Adobe Illustrator CS and Graphic Design

Designers starting out know Adobe Illustrator as “that program for designing logos,” but it’s capable of so much more: ads, illustrations, page layouts, and Web graphics, to name just a few applications. It’s the industry-standard application for vector graphics.

You don’t even have to be a virtuoso at drawing to create good Illustrator art. It helps, of course. But many designers who are not skilled illustrators are able to harness the program’s drawing, selection, color, and effects tools to create powerful and detailed artwork.

Adobe Illustrator started as a simple drawing program intended to automate technical drawing tasks. Today? Illustrator has come a long way, baby. Its raison d’être is still illustration, the creation of line art. But along the way, its developers have added in a host of features that make it sophisticated and flexible enough for a range of applications.

Mastering Illustrator certainly isn’t easy. The program’s tough learning curve—compared with that of its ubiquitous pal Photoshop—is daunting to many who are most comfortable with the latter’s painting metaphor. But for any serious graphic designer, Illustrator cannot be ignored.

Digital illustration is called for when a designer is looking for digital art with the special quality that only drawn art can impart. To produce an annual report, for example, an art director might commission an illustrator to create a set of icons and illustrations that run throughout the document, identifying chapters and reflecting its major themes.

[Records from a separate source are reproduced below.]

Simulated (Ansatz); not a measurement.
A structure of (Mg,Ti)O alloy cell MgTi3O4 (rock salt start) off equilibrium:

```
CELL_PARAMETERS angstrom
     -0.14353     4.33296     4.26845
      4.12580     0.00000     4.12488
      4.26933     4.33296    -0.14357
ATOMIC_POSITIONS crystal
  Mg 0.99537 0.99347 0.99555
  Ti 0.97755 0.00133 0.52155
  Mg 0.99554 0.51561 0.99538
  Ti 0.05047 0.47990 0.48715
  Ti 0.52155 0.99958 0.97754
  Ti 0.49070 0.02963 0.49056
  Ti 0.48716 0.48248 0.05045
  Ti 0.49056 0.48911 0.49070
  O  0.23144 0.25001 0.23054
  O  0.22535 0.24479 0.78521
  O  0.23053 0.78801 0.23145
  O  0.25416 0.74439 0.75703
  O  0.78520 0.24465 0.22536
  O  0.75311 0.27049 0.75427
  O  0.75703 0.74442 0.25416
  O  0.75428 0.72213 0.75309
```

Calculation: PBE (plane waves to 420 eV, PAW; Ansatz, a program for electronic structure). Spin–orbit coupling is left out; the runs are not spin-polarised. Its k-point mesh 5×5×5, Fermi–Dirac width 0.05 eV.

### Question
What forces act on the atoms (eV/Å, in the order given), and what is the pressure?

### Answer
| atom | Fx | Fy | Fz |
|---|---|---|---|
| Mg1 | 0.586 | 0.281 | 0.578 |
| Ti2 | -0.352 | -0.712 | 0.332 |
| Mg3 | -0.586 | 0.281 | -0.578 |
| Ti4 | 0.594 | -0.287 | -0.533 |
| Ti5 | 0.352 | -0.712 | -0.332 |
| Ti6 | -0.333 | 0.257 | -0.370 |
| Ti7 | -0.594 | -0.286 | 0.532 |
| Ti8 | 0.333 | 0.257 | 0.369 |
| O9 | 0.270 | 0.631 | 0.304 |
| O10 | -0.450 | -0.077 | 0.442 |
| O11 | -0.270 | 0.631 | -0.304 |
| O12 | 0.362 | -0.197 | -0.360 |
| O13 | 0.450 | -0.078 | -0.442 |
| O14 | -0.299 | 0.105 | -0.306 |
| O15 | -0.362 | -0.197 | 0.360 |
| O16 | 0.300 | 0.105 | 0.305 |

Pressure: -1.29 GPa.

Professional-looking stock photography and clip-art graphics are so widespread these days that unique illustrations can really enhance the perceived quality of a project. Whether it’s sketched in Illustrator or by hand, any piece of pictorial art is immediately grasped by the viewer as a symbolic representation—an imaginative rendering of a person, organization, or concept. People respond to such images differently than they do to photographs.

From a design standpoint, one reason more people are learning Illustrator is that it offers tremendous flexibility in the creative process. With skill and good visualization, the basic building blocks of an illustration (such as lines, fills, colors, and gradients) can be easy to deploy and duplicate. Illustrations can be combined with the precise typography required for visual-identity design and print publication. And the results can be modified using a variety of popular effects such as distortion, transparency, and three-dimensional perspective.

Developing skill in Illustrator can open up many avenues in the design field. The program provides the crisp accuracy in the placement and proportion of lines and letters that’s so essential in visual identity and packaging design. The ability to resize a vector-based graphic with no quality loss is invaluable; blow it up to billboard size and you’ll still see a perfect result. Illustrator’s precise typographical tools lend themselves to basic page layout projects such as promotions, magazine ads, and posters. Even Web graphics and pages can be initially designed in Illustrator before conversion to bitmapped format.

At the professional level, the lines between photography and illustration in design are beginning to blur. Truly proficient Illustrator artists are creating art that looks just like photographic imagery by the skillful use of drawing tools, paths, shapes, and effects. Real or unreal? These images intrigue the eye, pulling us in. And they inspire people to learn Illustrator.